Yuba City loses fight over Oroville Dam water
The State Water Project was authorized in 1951.
In 1960, voters approved a then-massive $1.75 billion general obligation bond measure to build a complex system of reservoirs, dams, power plants, pumping plants, canals and aqueducts operated by the Department of Water Resources to deliver water to contractors who received entitlements to an annual amount of water.
In return, repay a proportionate share of the financing and maintenance of the project facilities. Oroville Dam is the largest piece of the State Water Project.
A state appeals court has dealt Yuba City and other State Water Contractors a blow in their battle with the Department of Water Resources.
After eight years of litigation, the court upheld how the Department of Water Resources allocates revenue from hydropower production at Oroville Dam.
Water contractors from Southern California joined the litigation, filed in Sacramento County Superior Court in 2005, and defended the department's position.
"These complex issues, by their very nature, take many, many years to go through," said David Okita, general manager of the Solano County Water Agency, one of the plaintiffs.
"This one was very complex because the contract interpretation occurred in the '60s and '70s and nobody was around who you could call as a witness. The documents were lacking."
Diana Langley, Yuba City's deputy Public Works director, said the decision "does not have a significant impact on Yuba City. Yuba City's water allocation is very minor compared to the other State Water Contractors."
Earlier this month, the 3rd District Court of Appeals sided with a Sacramento County Superior Court judge, who ruled for the Department of Water Resources.
"The primary issue in this appeal after a court trial is whether the trial court properly interpreted the standard State Water Project contract regarding how to credit water recipients (contractors) with the revenues from Oroville Dam hydropower," the appeals court said.
The Department of Water Resources buys the power for use within the State Water Project, "although some of it is then pooled with other SWP system power and traded or resold on the open market."

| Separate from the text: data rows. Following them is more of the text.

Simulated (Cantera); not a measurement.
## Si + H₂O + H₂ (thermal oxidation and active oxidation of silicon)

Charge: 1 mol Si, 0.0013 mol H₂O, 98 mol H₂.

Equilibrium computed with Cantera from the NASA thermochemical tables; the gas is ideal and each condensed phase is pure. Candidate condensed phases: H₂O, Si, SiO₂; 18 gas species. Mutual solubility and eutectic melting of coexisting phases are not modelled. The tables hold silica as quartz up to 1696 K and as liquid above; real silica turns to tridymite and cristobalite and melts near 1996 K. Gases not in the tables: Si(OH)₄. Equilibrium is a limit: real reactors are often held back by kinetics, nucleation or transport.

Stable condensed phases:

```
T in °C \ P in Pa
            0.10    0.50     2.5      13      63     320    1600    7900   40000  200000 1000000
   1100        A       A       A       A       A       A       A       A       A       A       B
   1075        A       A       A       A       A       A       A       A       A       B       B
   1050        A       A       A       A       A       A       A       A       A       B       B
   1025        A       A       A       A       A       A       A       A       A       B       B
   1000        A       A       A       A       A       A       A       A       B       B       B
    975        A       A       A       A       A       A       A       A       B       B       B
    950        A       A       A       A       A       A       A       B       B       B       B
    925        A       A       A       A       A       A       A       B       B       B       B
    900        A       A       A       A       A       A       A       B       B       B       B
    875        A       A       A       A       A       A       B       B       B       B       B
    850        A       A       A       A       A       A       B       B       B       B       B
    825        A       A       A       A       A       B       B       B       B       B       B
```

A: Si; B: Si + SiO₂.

Yuba City was one of 14 plaintiffs in the suit. Butte County was another. They receive water from the State Water Project, primarily Oroville Dam, which voters authorized through a $1.75 billion bond.
The Sacramento County judge, in ruling for the Department of Water Resources, noted, "The central dispute in this case concerns the meaning of the term 'total revenues' from Hyatt-Thermalito power in ... those water supply contracts. Specifically, how Hyatt-Thermalito power is to be valued, and the effect of that valuation upon the price of (State Water Project) water to be paid by the contractors ... is at the very heart of this action."
Hyatt-Thermalito is part of the Oroville Dam complex.
Okita said if the plaintiffs had prevailed, "We would have had a recalculation of (the rate we pay), and our rate would have gone down, and those south of the Tehachapis would have gone up. How much was really not calculated."